Just typing this is making me drool all over again for these little babes. At first I thought these would be a good appetizer, but since I’m a major breakfast gal I thought, “Why not make these for breakfast?” I love to impress a crowd, and these bites did not disappoint. They also make for great leftovers and freeze fairly well, but who are you kidding? You and your guests will eat them all in one sitting, guaranteed.
P R E P
The prep for this is so easy you’ll even have time to make a batch of Bloody Mary’s before your friends come over. Minimal chopping involved and if you saw “mashed potatoes” and assumed you’d be peeling and boiling potatoes, you are in luck! I cheat big time and use instant potatoes because 1) I absolutely despise peeling potatoes and 2) you will want to save the time and manual labor making legit mashed potatoes. However, if you’re an overachiever or want to be authentic, by all means…mash your own potatoes.

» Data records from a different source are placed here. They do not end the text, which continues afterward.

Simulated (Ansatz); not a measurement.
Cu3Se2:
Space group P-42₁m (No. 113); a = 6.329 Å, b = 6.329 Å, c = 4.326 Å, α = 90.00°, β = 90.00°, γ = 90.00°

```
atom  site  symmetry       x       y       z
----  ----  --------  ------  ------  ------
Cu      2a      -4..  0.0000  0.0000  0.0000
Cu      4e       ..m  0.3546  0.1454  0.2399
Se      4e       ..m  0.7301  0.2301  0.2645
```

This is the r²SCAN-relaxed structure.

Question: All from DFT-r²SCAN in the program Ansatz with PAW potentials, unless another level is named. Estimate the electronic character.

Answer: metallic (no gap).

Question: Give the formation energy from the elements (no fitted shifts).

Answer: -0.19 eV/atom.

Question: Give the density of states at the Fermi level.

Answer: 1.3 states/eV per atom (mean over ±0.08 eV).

The only thing I’d consider “prep” for this is making the bacon ahead of time!
What you’ll need
- Muffin tin, sprayed with pam. Crucial so that they don’t stick!
- 1 large bowl.
- 1 24 ounce packet of mashed potatoes; roughly 2-3 cups. You can find these usually within the same aisle as pasta in your local grocery store. Pick whichever one you want (no need to be picky about brands), but make sure to get just regular “buttered” potatoes. There’s a ton of flavor with these so you won’t want to mask that with a flavored potato mix).
- 4 eggs.
- 1 cup of shredded cheddar cheese. Keep a little extra for garnishing!
- 1/4 cup grated Parmesan cheese.
- 6 slices of cooked bacon, chopped/crumbled. Keep a little for garnishing!
- 1 teaspoon of garlic powder.
- 3 tablespoons of chopped chives.
- 1/4 teaspoon black pepper.
- 1/4-1/2 teaspoon of cayenne pepper. I LOVE a good kick, but if you have wimpy guests stick to the 1/4 tsp.
Total Prep Time: 20 minutes (not including the cooked bacon)
Servings: 12 bites (roughly 6 servings)
- Preheat oven to 400 degrees. If you haven’t already, start cooking up the bacon while your oven pre-heats.
- In a large bowl, combine alllllll your ingredients.
- Spray your muffin tin (if you haven’t already) with Pam or any other non-stick spray. Divide mixture evenly among your pan.
- Stick those babes in the oven and cook for around 35-40 minutes.
- Remove from oven and let cool for 5 minutes. Gently remove each lil’ bite (I tend to use a knife to help lift them out).
- Serve up with a dollop of sour cream, chives, bacon, cheese…anything you/your guests would like. Enjoy!
POST COOKING NOTES
- These babes work great for a crowd, but they’re also just as good as leftovers. You can keep these in your fridge for up to 4 days in an air-tight container.
- I wouldn’t recommend freezing OR making ahead of time. Something about the freshness of the potatoes is hard to beat.